‘Master of spin’ resigns and takes heat off Blair
He resigned yesterday as Mr Blair's director of communications and strategy. Mr Campbell, a "master of spin" insisted his departure had nothing to do with the Hutton Inquiry or weapons expert Dr David Kelly's apparent suicide.
He said he wanted to "get a life back for me and my family" after working for Mr Blair since 1994.
Mr Campbell's partner and mother of their three children Fiona Millar, who works for Mr Blair's wife Cherie, will leave No 10 at the same time. However, his resignation was viewed widely as a move to deflect pressure from Mr Blair, whose standing in popularity polls has plummeted since the Iraq war, and the suicide of Dr Kelly.
Mr Campbell claimed in a statement yesterday that he had agreed with Mr Blair on April 7 this year that he would leave this summer. Yet, when the BBC reported after Dr Kelly's death that Mr Campbell would be stepping down later this year, he described it as "wishful thinking".
His departure will ease pressure on Mr Blair whose administration is currently enduring, through the Hutton Inquiry, its most intense public examination since coming to power.
Mr Campbell's decision to announce his resignation now will be seen as an attempt to pre-empt any critical findings by Lord Hutton. He will be replaced by former Labour communications chief David Hill.
Mr Campbell's departure brings to a close a chapter in politics
dominated by claims he had brought the art of "spin" to the centre of British government like never before. Speculation is bound to centre on whether Mr Hill will enjoy the same right as a political appointee to give executive orders to civil servants, a privilege conferred on Mr Campbell and Mr Blair's chief of staff Jonathan Powell.

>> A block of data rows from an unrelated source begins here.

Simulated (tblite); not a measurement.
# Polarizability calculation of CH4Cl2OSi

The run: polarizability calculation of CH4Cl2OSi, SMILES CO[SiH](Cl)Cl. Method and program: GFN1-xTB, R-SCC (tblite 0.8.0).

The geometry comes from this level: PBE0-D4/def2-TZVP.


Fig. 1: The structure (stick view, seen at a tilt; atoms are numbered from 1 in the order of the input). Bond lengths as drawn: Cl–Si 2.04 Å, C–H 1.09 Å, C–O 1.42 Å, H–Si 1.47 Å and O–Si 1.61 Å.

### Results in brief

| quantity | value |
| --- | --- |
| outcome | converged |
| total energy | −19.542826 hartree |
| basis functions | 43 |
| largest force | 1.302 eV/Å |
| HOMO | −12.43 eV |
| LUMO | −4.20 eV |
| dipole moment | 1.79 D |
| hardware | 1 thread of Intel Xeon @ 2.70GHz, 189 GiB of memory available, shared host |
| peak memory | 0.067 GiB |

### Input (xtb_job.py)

Mr Campbell said: "There are huge upsides in a position like this the people, the events and places that you encounter and experience; the feeling that you are able to make a difference; the knowledge that you are witnessing history in the making. But there are downsides too and these are mostly borne by your family."
Mr Campbell said he wanted to write about politics and sport, broadcast and give speeches.
But he made clear he did not want to become an MP and said any books he might write including his now famous diaries were "some time off".